What did the bird say? Part 8 - fast Squeeze-net on 800k images - 500s per epoch (instead of 10k - 20k seconds)

What worked, what did not, or how to speed up your model training 20x times

Posted by snakers41 on August 19, 2017


TLDR of the article - training a CNN with ca. 500k  files in the train dataset  (128 batch size) only ca. 500s per epoch


Article list

What did the bird say? Bird voice recognition. Part 1 - the beginning

What did the bird say? Bird voice recognition. Part 2 - taxonomy

What did the bird say? Bird voice recognition. Part 3 - Listen to the birds

What did the bird say? Bird voice recognition. Part 4 - Dataset choice, data download and pre-processing, visualization and analysis

What did the bird say? Bird voice recognition. Part 5 - Data pre-processing for CNNs

What did the bird say? Bird voice recognition. Part 6 - Neural network MVP

What  did the bird say? Bird voice recognition. Part 7 - full dataset preprocessing (169GB)
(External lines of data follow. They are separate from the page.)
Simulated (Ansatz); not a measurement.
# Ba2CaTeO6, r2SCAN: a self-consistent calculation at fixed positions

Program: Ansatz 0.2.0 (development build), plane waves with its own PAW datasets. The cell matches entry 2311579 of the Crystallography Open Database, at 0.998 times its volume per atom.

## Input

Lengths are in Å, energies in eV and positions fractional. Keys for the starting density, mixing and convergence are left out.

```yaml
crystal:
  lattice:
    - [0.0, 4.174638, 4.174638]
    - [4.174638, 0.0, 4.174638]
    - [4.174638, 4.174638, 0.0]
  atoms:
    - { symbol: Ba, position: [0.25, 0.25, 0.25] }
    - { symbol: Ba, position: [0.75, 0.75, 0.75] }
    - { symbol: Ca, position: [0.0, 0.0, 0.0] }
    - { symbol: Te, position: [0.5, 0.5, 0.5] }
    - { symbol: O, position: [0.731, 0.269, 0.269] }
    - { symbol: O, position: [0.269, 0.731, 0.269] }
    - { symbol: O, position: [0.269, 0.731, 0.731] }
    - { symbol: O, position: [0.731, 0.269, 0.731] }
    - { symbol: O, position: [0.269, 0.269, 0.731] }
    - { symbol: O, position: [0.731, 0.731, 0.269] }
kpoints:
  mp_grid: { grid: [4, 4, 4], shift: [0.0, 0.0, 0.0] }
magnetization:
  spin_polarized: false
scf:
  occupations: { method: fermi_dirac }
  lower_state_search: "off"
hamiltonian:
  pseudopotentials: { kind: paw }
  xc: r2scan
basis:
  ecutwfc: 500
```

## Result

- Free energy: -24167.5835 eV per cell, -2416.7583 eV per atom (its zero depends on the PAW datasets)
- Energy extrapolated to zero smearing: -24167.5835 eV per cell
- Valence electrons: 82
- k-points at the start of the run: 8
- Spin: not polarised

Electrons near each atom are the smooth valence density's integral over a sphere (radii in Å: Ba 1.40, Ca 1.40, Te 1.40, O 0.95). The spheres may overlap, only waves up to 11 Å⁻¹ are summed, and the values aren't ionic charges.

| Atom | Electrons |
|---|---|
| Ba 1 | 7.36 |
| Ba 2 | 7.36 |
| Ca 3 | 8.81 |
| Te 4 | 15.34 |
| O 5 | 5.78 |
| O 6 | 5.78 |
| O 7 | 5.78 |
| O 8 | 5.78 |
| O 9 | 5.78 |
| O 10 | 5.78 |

What  did the bird say? Bird voice recognition. Part 8 - fast Squeeze-net on 800k images - 500s per epoch (10-20x speed up)

0. TLDR - what helps train CNNs 10-20x faster with reasonable accuracy?

So, if you have read my previous articles,  probably you may have noticed that had everything ready to train the model, for bird voice recognition but for the actual pipeline, model architecture and training itself. After researching what I found available on the subject, these approaches helped me to speed up my training time 10-20s:

  • Loading and preprocessing files in multiple threads in Keras - 5-10x speed bump (it saturates when you reach a theoretical IO bandwidth of your drive);


    A noticeable speed bump, right? Trend continues  with more processes if you also factor image preprocessing into equation

  • Using an SSD instead of HDD - 1.5 - 2x speed bump (actually in my case I tried a mdadm RAID-10 array, but for some reason it saturated after processing  ca. 10% of the images);



    First one is mdadm RAID-10 array,  the second one is SSD

  • Using Squeeze net architecture instead of mode traditional (VGG-16) and heavier models (ResNet, AlexNet, Inception Nets) - 4-5x speed bump;
  • Probably loading your files into RAM will give you some additional speed bump, but images are compressed and simple calculation (800k pics *  200x64 * 1 channel * 4 bytes per pixel in float32) yields that the full grayscale dataset would take around 40GBs of RAM (I had 16 when doing the model);
  • Using cyclical learning rates may help you with faster / more stable convergence;
  • Also practice tells me that using batchnorm in the CNN architecture also helps, but I did not test it. In in applying heavier CNN designs (U-NET) I noticed 2-3x speed up in training time;

1. Useful links on the subject

Actually when you have this many files, there are three options on how to organize them:

  • Have a folder for each category (which did not fit me because I wanted to test species vs. genera model) and use flow_from_directory from Keras;
  • Write image augmentation / generators from scratch and / or use some Kaggle kernel boilerplates;
  • Use some kind of solution described here;


I ended up using a mixed approach having written a custom generator on top of Keras generators.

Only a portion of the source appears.